It was Captain James Cook who brought verdant Vancouver Island to the attention of the British in 1778 during one of his voyages to the Pacific Northwest. The island was eventually named after the British naval captain George Vancouver, who had attempted a friendly settlement with Spanish colonizers over the island in 1792.
In 1849, the British gained sovereignty over the 460 kilometer-long (or 285 mile-long) island that covers more than 12,000 square miles. In 1846, the United States and Britain had established the 49th parallel as the primary international boundary in the Pacific Northwest, with a small dip south to encompass Vancouver Island and the nearby Gulf Islands, which happen to be the only parts of Canadian land south of the 49th parallel marker. The Island is the top of a partially submerged mountain system.

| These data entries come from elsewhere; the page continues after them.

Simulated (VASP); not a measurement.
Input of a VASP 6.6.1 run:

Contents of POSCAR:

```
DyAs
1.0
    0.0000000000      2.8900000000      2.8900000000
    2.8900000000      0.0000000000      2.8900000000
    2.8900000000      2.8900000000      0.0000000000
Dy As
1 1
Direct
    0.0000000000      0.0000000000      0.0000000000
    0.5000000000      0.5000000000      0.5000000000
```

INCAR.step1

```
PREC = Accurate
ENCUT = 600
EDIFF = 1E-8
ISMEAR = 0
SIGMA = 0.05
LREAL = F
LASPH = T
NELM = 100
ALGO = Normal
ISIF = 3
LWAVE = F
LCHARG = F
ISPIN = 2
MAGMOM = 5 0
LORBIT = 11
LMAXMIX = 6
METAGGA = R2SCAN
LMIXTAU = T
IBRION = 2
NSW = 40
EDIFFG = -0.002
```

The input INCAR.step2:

Victoria, on the southern tip of the island, is the capital city of the province of British Columbia. Almost half of the island’s population lives in Victoria. It is also the port of entry for the majority of visitors, who arrive by air, including numerous float planes, or on one of the many ferries from mainland Canada or Seattle, Washington. The city is adorned with flowers, especially on the grounds of the grand dame of the island's hotels, the Fairmont Empress. The nearby century-old Butchart Gardens is one of the world’s best-known public gardens, a haven of 55 acres of gardens, 900 varieties of bedding plants, and 26 greenhouses.
Many species of whales populate the waters surrounding the island or migrate through the area. Whale watching tours are thus a popular tourist attraction. On a zodiac boat tour I took off the western coast, I was treated to shows by gray and humpback whales, sea otters, seals, and sea lions. Soaring bald eagles accompanied our boat to the docks on the way home. Orcas, sometimes known as killer whales, can be seen during certain seasons. Bear watching tours to observe as the bears forage for food from platforms or boats have increased in popularity.
Indigenous people lived on Vancouver Island for thousands of years before the European settlers arrived. The primary groups are the Kwakwaka’wakw, Nuu-chah-nulth, and Coast Salish peoples. The term “First Nations” generally identifies Indigenous people in Canada who are neither Inuit nor Metis people. Collectively, First Nations, Inuit, and Metis peoples constitute Indigenous Peoples of the Americas, though there is no legally recognized definition of the term.
The Canadian government officially apologized to its Aboriginal peoples in 2008 for the separate school system that had been in place for more than a century. The prime minister acknowledged that its former official policy of assimilation was wrong and had a lasting, damaging impact on Aboriginal culture, heritage, and language. Healing has progressed in recent years.
The Royal BC Museum in Victoria now showcases many First Nations’ cultures in British Columbia. The Museum’s collections represent 10,000 years of history from across the province. When I visited in August 2024, I toured a First Peoples’ language exhibit in the Museum, called Our Living Languages, First Peoples’ Voices in British Columbia. The exhibit stressed the desire and effort to revitalize First Peoples’ languages, primarily preserved by elders in the First Peoples communities despite governmental long-time restrictions on usage.
Indigenous art is now celebrated on Vancouver Island, with totem poles dotting public parks, for example. The original inhabitants of the land on which various modern buildings have been established are frequently recognized today, including with honorary plaques.
Outside of the capital city, travelers can explore old-growth forests, snowcapped mountains, rugged shorelines, and a diverse ecosystem on Vancouver Island. A stop in Cathedral Grove in MacMillan Provincial Park was a highlight of my cross-island drive. Eight-hundred-year-old Douglas fir trees loom above visitors in the park, and boardwalk paths have been constructed in many park areas to protect the giants.
The surf town of Tofino is also a popular island attraction. Reachable primarily by Highway 4, the only road that cuts east-west across the island, the town of only 2,500 residents or so has a laid-back vibe. Pacific Rim National Park Reserve is on the way to Tofino, and the drive is a pretty, winding one, across some mountains and with a few lake views. Visitors come to Tofino to watch storms on the water during the winter months.
I, personally, am partial to Tofino’s southern neighbor and slightly smaller town, Ucluelet, colloquially known as Ukee. The Wild Pacific Trail partially winds along the coast of Ucluelet, offering views of gorgeous coastline and, inland, ancient forests. Ucluelet’s oceanic climate resembles that of Ireland.
The rest of Canada envies the mild winters and moderate summers enjoyed on Vancouver Island. The world should envy its towering old-growth forests, its abundant marine life, and its gorgeous, diverse landscapes.